FAQ for CVE-4854 – BIND Vulnerability

In order to help our customers with their DNS-related questions, we wrote this blog post regarding the recently announced BIND vulnerability, CVE-4854.

What happened?

ISC announced a critical vulnerability in the popular BIND DNS software. This might affect you.  BIND servers configured either as caching or authoritative are vulnerable.

A patch was made available that fixes the issue on the standard BIND server.

I have Secure64 DNS Cache/Authority/Signer, Am I vulnerable?

No, Secure64 does not share any code with BIND. To be 100% sure we have reverse engineered the patch in our lab and created an exploit that we tested against our product. We have verified that our products are not vulnerable.

Commercial vendors of BIND appliances such as Infoblox, Bluecat and F5 appear to be vulnerable. Please contact them for information on how to patch your system.

How critical is this vulnerability?

It is very critical as it is remotely exploitable.  That means that anybody can send a specially crafted query to crash a BIND server. It is also easy to spoof the sender so that it is impossible to trace who sent the packet.

From what we understand in our lab, the BIND vulnerability can be exploited to crash the BIND server. But we can’t see a way to get the BIND server to run arbitrary code by exploiting this bug.

I have BIND servers in my setup. What do I need to do?

If your BIND servers are receiving queries from the internet or your internal network, then you need to contact ISC or your appliance vendor for a patch and apply it immediately.  There is no known workaround.

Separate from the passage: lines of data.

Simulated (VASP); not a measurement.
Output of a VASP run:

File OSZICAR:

If your BIND servers are hidden masters and do not receive any queries other than zone transfers from your slaves, then you might want to consider waiting until the next scheduled service window before performing the upgrade.

Are there any exploits in the wild?

According to the ISC website, the issues have been reported by several customers, indicating exploits in the wild. The expectation is that more hackers will start to take advantage of this vulnerability as it is pretty easy to figure out what packet to send.

If your BIND server crashed and left the following message in your syslog, then you are vulnerable:

REQUIRE(region->length >=  4 ) failed”

Can I block this with my firewall/IPS/DDoS equipment?

The offending packet is a regular query so it is not possible to block a certain port or Ip-address. What is needed is deeper inspection into the DNS packet itself. Some firewalls and IPS systems are capable of such deeper inspection and can theoretically protect against the attack if they are configured correctly.